Other potentially worthy notions make it through a swamp of prejudice and dogma only at the expense of their effectiveness: using top-up fees to bankroll universities is a case in point.

Others fall foul of the Heath Robinson law of efficiency: there is no point in setting up hugely complex mechanisms if the end product is ultimately trivial and can be done better and simpler.

Remember Heath Robinson? He devised fiendishly intricate machines with wires and pulleys and giros, gismos, mirrors, pins and thingummyjigs. They circumnavigated entire houses to operate a steel digit that would pick your nose less effectively than you could manage yourself.

In the sane world these things never get built. In the FE sector we employ armies to ensure they do. And the latest monster is now among us in the form of a Learning and Skills Council consultation called Measuring success in the learning and skills sector. This proposes costly and time-wasting systems to find ways of measuring what really counts as success in FE.

Since an inspectorate of one sort or another, the Further Education and Funding Council and now the Office for Standards in EducationAdult Learning Inspectorate, has been with us since we crawled out of the primordial pit of local education authority control, you would think they’d have cracked it by now.

External inspection is designed to improve standards and create success.

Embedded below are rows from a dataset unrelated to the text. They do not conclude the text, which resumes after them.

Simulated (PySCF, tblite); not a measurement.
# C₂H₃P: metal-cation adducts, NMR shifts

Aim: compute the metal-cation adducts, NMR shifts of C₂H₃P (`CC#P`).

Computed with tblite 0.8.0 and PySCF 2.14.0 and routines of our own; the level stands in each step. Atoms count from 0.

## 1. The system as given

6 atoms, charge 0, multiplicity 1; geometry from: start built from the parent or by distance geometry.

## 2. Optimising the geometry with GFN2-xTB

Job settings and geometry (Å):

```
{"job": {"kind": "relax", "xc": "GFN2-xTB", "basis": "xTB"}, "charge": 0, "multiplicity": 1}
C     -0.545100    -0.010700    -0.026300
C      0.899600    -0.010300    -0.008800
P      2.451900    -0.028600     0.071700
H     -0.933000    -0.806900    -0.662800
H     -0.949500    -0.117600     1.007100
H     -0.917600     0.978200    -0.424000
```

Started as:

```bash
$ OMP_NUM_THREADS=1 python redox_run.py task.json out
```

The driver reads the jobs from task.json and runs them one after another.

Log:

If, after 10 years, a billion pounds and a trillion reports, Ofsted hasn’t found any success to measure, or a way of measuring it, then it has failed to do what it set out to do and should be abolished as pointless. And then we really should need to look for new ways of measuring success. Since Ofsted is still with us, presumably it is working, colleges are getting better and better, and the reports are measuring it.

Ah, I hear you say; but they measure success from a limited viewpoint and don’t take account of the different challenges colleges face. Colleges full of Simons and Emmas in Surrey get better reports than colleges with Traceys and Sujindhers in Birmingham.

Sadly, you are probably right, but the new set of measures is not designed to replace Ofsted or correct its in-built bias. Instead, it is searching for new things and predictably it has hit on the old“value-added” chestnut.

In a value-added system, you are judged not on what you achieve in absolute terms, but on how well you use the material you have to hand.

In a value-added world, Poland would be judged the most-visited country anywhere. Belgium would be the most exciting, Iraq the most peaceful and Germany the place to go for a good laugh. A worthy attempt to correct natural injustice, but hardly convincing.

And value-added is not the only proposal by any means. There is one which seeks “to develop a summary of qualification level success for each provider, taking into account curriculum profile”. I think I know what this means and it would be a great outcome.

Put simply, if your curriculum profile involves teaching level 3 key skills to bored teenagers, you are unlikely to match the success rates of a college which hands out governors’ certificates for a three-day course on aromatherapy.

Now I understand this and you probably do, but will the woman who employs our leavers to sharpen her widget-grinders? Will we ever find a way of expressing such a complex situation in a simple enough form to mean anything to anyone not steeped in our peculiarities? And if the measures aren’t for them, who are they for?

Well, I think I know what the problem is. Whoever drafted the learning and skills act made a monumental error when they gave the LSC the task of driving up standards and measuring quality.

The poor old LSC has spent a fortune in the past three years trying to find out how it can carry out that role without being Ofsted, without creating a bureaucratic juggernaut and without shattering the fragile partnerships it is building with its providers. In the process, it has created a true horror, hated throughout the sector, mocked and jeered at by everyone who experiences it, known as “provider performance review”.

It started as a three-times-a-year exercise, came down to two, is now at one and will shortly, I confidently expect, disappear into the orifice whence it emerged. In the process, those LSC staff with intellect and compassion suffered a collective crisis of guilt at having to inflict this pestilence on already over-regulated colleges.

Measuring success in FE is the response to that guilt and the product of liberal, well-meaning Heath Robinsons keen to let the world know about the real FE. They want fairness, justice, equality, truth, and all the other things we aren’t used to in colleges, to shine through at last. To assess their chances, see above.